BLOG: How to work with transport stream and HEVC as mezzanine file format?

15 June 2021



Defined in the 90s with the emergence of digital video broadcasting, the transport stream format has proven itself and is still widely used, both in contribution and in broadcasting. Its specifications have evolved over time, and the transport stream format can now carry a large number of video and audio codecs, as well as countless metadata. We will study in this article how this historical format can in fact be used as a mezzanine (or pivot) format in a broadcast processing chain, and how to take advantage of the spread of more efficient codecs such as HEVC, AV1 or VVC.


What is transport stream?

Let’s start by recalling the specifics of transport stream (TS), which as its name suggests is not a file format but a stream format. TS is a synchronous stream of 188 Bytes TS packets (or 204 Bytes), each TS packet containing a 4 bytes header, an optional adaptation field, and a payload. A TS is a multiplex of multiple elementary streams, each elementary stream being a sequence of TS packets with the same PID (Packet Identifier) value in its header.TS1

Each elementary data stream (video, audio, metadata, etc.) represents an ES (Elementary Stream). These elementary streams are then packetized to form the PES (Packetized Elementary Stream) layer and thus each PES is attached to an identifier called its PID.TS2

In order to then be able to correctly demultiplex the different data and select the desired services, a Program-specific information (PSI) metadata is generated for each channel.

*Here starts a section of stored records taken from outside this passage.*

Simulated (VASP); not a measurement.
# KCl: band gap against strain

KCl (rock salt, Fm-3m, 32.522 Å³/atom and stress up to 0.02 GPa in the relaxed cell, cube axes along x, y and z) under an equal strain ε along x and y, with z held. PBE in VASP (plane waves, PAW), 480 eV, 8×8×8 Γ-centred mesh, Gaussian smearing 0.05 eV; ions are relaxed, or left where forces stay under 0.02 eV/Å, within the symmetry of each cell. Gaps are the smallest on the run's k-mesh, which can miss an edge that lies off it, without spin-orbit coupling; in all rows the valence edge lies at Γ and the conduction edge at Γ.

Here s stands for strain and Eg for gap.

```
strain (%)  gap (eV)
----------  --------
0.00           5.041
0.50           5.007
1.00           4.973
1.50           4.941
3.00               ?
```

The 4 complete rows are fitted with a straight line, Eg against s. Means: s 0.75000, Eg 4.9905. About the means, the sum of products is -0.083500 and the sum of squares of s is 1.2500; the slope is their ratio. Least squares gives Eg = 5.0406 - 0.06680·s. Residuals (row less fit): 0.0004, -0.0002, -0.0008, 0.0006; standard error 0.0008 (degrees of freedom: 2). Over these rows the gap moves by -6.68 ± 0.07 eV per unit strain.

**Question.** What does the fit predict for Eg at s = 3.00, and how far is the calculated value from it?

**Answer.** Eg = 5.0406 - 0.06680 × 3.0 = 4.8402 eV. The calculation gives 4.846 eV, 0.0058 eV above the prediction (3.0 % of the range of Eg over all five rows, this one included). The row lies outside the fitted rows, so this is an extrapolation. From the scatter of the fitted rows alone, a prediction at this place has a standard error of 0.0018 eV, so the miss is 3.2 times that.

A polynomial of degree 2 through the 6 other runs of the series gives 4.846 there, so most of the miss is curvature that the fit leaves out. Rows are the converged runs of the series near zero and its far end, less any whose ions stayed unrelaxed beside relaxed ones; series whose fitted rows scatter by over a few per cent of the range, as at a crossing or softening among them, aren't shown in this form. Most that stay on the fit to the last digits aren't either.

The PSI data as defined by ISO/IEC 13818-1 (MPEG-2 Part 1: Systems) includes four tables:

  • PAT (Program Association Table)
  • PMT (Program Mapping Table)
  • CAT (Conditional Access Table – Optional)
  • NIT (Network Information Table – Optional)

Depending on the areas and applications, extensions of the TS specifications have been defined: DVB in Europe, ATSC in the USA, ISDB-T in Japan and LATAM for example.

Depending on the broadcast media used, other types of tables may be present in the streams, such as the various PSIP (Program and System Information Protocol) information defined within the framework of the ATSC and making it possible to transmit additional information relating to programs (System Time Table (STT), Event Information Table (EIT)…). Some of these tables are also used and defined in other standards such as DVB or ISDB-T. SDT (Service Description Tables) are also widely used in DVB, ATSC and ISDB-T distributions.

Extra information, such as SCTE-35 markers used for add insertion / splicing points, can also be transmitted over transport streams on specific PIDs.

Transport stream also contains synchronization information such as PCR (in order to regenerate the proper clock on receiver side) and PTS/DTS (Presentation and Decoding Time Stamps for audio and video decoding and buffer management).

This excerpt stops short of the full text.